Geraldine Cummins, daughter of Professor Ashley Cummins, had tried automatic writing for the first time a year before, and found that she was a natural medium.
The captain and his wife were hoping to contact friends through the ‘ouija board’
*
, a glass on a smooth surface, surrounded by the letters of the alphabet; when fingers of the sitters are laid lightly on top of the glass, it may move from letter to letter, spelling out words.
On this occasion, the board quickly spelled out the name ‘Frederick Myers’ and asked: ‘Do you know my friends?’ Asked which friends, he replied Barrett and Balfour.
He then explained that he wanted to establish a ‘cross correspondence’.
The captain and his wife were rather disappointed to have Myers communicating instead of their own friends, so the session came to an end.
But ‘Myers’ continued to communicate, and a week later announced his presence at another of Miss Cummins’s automatic writing sessions.
Asked about the
problems of communication, he explained that their method was to ‘impress’ the ‘inner mind’ of the medium with the message, and that the inner mind would then send it on to the brain.
‘The brain is a mere merchanism.
The inner mind is like soft wax, it receives our thoughts … but it must produce the words that clothe it.
That is what makes cross-correspondence so very difficult.’ This certainly seems to explain why the Cross Correspondences often sound so muddled.
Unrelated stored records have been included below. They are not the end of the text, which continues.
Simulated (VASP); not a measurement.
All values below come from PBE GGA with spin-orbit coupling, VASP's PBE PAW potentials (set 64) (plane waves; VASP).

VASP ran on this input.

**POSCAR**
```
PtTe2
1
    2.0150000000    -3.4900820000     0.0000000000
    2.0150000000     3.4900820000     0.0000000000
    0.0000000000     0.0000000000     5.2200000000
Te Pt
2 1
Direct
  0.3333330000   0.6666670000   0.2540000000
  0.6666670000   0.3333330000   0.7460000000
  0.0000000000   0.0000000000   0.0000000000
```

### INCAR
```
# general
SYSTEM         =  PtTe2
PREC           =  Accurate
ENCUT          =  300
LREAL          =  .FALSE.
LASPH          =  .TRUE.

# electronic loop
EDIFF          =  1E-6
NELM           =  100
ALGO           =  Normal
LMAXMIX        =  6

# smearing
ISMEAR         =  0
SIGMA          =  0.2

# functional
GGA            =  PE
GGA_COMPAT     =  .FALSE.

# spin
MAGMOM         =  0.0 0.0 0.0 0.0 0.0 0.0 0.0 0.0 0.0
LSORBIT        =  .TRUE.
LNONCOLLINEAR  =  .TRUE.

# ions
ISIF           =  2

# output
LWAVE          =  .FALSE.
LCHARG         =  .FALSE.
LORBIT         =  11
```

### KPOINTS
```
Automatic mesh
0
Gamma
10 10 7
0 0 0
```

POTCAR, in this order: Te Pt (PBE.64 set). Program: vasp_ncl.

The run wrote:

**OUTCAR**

Myers soon announced an interesting project — to try to communicate through Mrs Leonard’s ‘control’ ‘Feda’ immediately after communicating through Geraldine Cummins.
He suggested that the subject of the message should be telepathy and the views of his friend Lord Balfour.
Miss Gibbes pointed out that this was not a good idea, because she had recently been at a public meeting at which Balfour had spoken about telepathy, and it had been reported in the press.
So it could be objected that the medium was already thinking about the subject.
‘Myers’ agreed, and said that in that case, he would talk about the book he had intended to write before his death — a book expressing his conviction that life after death had been proved beyond all doubt.

The next day, Miss Gibbes hurried along to see Mrs Osborne Leonard, making quite sure she dropped no hint about her purpose in coming.
‘Feda’, Mrs Leonard’s ‘control’, said that there were several spirits hanging around waiting to communicate.
Miss Gibbes said she had somebody special in mind — an important man.
At this, ‘Feda’ announced that an elderly man was present.
Trying to ‘pick up’ his name, she could only get the impression of a capital M.
The man, she said, was showing her poetry, which was one of his main interests — ‘he seems to have been rather clever in understanding old poets — Virgil particularly’.
She then added the important comment: ‘He is keeping an appointment with you.’ Soon after this, she announced the man’s Christian name: ‘Fred — I keep getting Fred.’ (Myers was known to his friends as Fred.) And she added that Miss Gibbes had been in touch with Fred on the previous day.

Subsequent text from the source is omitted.